But who's ultimately right, the child or Orwell? What should we live our lives by, the child's belief in magic or Orwell's pan-adult realism? What's to be the end of our lives and of human history, divine magic or a boot in the face? At the end of the final day, what's reality and what's naivete?

The more adult and sophisticated we become the greater the temptation to opt for the view of Orwell. We wish, of course, that it wasn't so, that there was somewhere a divine magic that could make for happy endings, but, stoically or bitterly, we accept that things are otherwise. When all is said and done, the facts seem to say that darkness triumphs over light, loneliness over community, self-interest over love, egoism over altruism, injustice over justice, bitterness over compassion, tastelessness over beauty, and death over life. To believe the opposite, it would seem, is to be naive, whistling in the dark, setting oneself up for a massive disillusionment.

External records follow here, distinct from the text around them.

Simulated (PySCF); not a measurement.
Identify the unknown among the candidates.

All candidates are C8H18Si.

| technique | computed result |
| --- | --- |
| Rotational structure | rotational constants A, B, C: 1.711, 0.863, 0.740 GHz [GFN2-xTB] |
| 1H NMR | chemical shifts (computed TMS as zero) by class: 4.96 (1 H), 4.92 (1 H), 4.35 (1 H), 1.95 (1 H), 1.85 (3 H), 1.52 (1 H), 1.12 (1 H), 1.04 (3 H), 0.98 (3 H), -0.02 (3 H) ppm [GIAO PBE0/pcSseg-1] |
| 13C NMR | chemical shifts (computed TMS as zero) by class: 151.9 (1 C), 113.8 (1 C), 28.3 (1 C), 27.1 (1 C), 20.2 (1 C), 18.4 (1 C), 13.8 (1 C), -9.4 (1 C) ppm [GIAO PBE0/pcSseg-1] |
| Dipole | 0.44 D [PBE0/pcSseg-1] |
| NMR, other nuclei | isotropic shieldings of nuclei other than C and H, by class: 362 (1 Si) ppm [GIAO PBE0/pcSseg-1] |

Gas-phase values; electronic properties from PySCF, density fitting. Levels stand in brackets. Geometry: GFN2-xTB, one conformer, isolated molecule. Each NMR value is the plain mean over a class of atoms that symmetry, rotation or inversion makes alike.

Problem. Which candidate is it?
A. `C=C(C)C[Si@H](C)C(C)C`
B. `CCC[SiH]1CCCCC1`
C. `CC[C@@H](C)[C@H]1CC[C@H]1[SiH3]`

An acceptance of reality demands realism and this, in its turn, demands a certain despair. We don't so much, to nuance Thoreau, live lives of quiet desperation as we live lives of quiet, practical despair. This takes various forms: For some, this is the unconscious attitude that, since nothing ultimately means anything anyway, we should try at least to get our share of riches, comfort, and pleasure in this life. For others, this expresses itself in a simple bitterness, that life isn't fair and we have been short-changed. In its higher expressions, this shows itself (to use Albert Camus' beautiful phraseology) in "metaphysical rebellion", in an attitude which believes that ultimately selfishness, injustice, and death are paramount, but we can create some temporary dignity and meaning by fighting these in the meantime.

In the end, however, no matter how noble its visage, despair is despair. When there is no power or magic beyond our own a boot in the face is our final destiny.

The resurrection of Jesus, however, exposes this supposed realism for what it is, a naivete. In the resurrection of Jesus, things are turned upside-down and the supposed hard-facts are blown to hell, literally. What looks like naivete is in fact final truth and what looks like hard truth is naivete.

If we believe in the resurrection, then Orwell is wrong and the child is right, the hard empiricists are wrong and the pious are right, those who stopped believing in magic are wrong and those who profess the creed are right, fairy-tales are more true than the law of entropy, the law of love is more binding than the law of gravity, the Holy Spirit is more of a physical force than all the winds in the world, and the infinite horizon of eternity rather than the mortal limit of our world is what we need to look to and run our lives by.

What's important in all of this is not who's right and who's wrong, but what ultimately we should guide our lives by. What is the ultimate truth? For a believer, that truth is not the empirical facts, further deconstructed and hardened, by the Enlightenment, but God's power as revealed in the resurrection of Jesus. If the resurrection happened, and it did, the faith of hundreds of millions of men and women cannot be sustained for 2000 years on a wish or a lie, then to believe in divine magic and happy endings is right. To believe in the resurrection is to believe Julian of Norwich's wonderful dictum: And all will be well and all will be well and every manner of being will be well. In the resurrection of Jesus we see that final end of the story, our story and the story of human history, will not be a boot in the face but, as we always sensed as children, the wonderful triumph of light, love, justice, graciousness, beauty, joyous-embrace, and God.

If we believe in the resurrection of Jesus, we can stare the empirical facts in the face, no matter how bad, and know that injustice, selfishness, violence, loneliness, chaos, and death are only an interim chapter in the story.

Beyond all pain and present frustrations, there is Someone who loves us more dearly than does any fairy-godmother and that Someone, God, has a magic wand that is infinitely more powerful than any fairy-tale has ever imagined.